But nobody has a grill exactly like Richard Batliner's.
The Lee's Summit man and his smoker -- which weighs about a ton and was made with quarter-inch steel -- was recently in the American Royal Parade with other local grillers in what organizers called the "pit parade."
Like all conversation pieces, Batliner's grill -- in the shape of a giant pink pig -- has a story.
About 10 years ago, Batliner and his son Chris were riding around one day when Richard spotted the grill in a farmer's front yard. Chris kept driving, but his dad was hooked.
"I said, 'No, stop, back up. That thing's for sale,"' Batliner remembers.
Chris was doubtful, seeing no "for sale" sign. Then his dad reminded him of an unwritten rule: "Anything that's in the front yard of a farmer's house is for sale."

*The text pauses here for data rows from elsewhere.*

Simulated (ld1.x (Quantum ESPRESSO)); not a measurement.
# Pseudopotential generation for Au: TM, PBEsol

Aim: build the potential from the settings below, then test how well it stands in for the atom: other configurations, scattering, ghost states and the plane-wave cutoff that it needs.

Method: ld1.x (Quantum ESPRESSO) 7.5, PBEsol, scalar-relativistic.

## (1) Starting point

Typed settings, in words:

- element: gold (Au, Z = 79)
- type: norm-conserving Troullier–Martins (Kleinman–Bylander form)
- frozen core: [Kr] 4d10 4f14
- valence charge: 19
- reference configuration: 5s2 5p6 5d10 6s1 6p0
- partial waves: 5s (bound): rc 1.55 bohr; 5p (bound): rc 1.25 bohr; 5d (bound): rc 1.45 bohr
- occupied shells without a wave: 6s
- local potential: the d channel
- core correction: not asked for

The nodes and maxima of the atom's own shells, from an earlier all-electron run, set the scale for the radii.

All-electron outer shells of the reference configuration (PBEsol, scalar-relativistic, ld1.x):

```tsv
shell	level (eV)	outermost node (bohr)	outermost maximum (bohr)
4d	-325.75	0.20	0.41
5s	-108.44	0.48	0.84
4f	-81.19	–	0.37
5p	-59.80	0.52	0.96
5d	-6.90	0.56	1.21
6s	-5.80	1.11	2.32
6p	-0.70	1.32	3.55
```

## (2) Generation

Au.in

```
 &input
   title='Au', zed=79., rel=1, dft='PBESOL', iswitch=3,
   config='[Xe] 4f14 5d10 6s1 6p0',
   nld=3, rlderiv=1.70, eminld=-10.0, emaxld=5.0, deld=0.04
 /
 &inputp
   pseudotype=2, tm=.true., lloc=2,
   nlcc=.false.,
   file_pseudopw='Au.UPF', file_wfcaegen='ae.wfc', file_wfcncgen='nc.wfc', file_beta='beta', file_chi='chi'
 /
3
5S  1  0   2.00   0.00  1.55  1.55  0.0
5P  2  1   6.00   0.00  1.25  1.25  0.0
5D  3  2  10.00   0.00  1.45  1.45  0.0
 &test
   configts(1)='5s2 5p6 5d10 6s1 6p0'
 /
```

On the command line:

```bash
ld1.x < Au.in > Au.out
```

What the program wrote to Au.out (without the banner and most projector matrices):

As it turns out, Batliner was right. The old man who lived there, a farmer who did some welding on the side, was ready to sell, Batliner said. The man had made the grill for a catering business, but the transaction fell through. The pig -- this fantastic, one-of-a-kind masterpiece -- had nowhere else to go.
Batliner dragged his new grill to Arrowhead Stadium for a tailgating party, and the response was amazing. Strangers kept stopping to ask questions and take pictures.
Every so often, Batliner gets offered catering jobs, but he's never accepted. He doesn't compete in grilling contests, either.
No, the pig's saved mostly for family cookouts, neighborhood parties and the giant summer luau where the elder Batliner cooks for 350 friends.
If you want a grill like Batliner's, forget about it. The old farmer vowed to never make another, Batliner said. Other people asked him to build giant metal pigs for them. As far as Batliner knows, he never did.
"There's just one of them," Batliner said. "I guarantee you."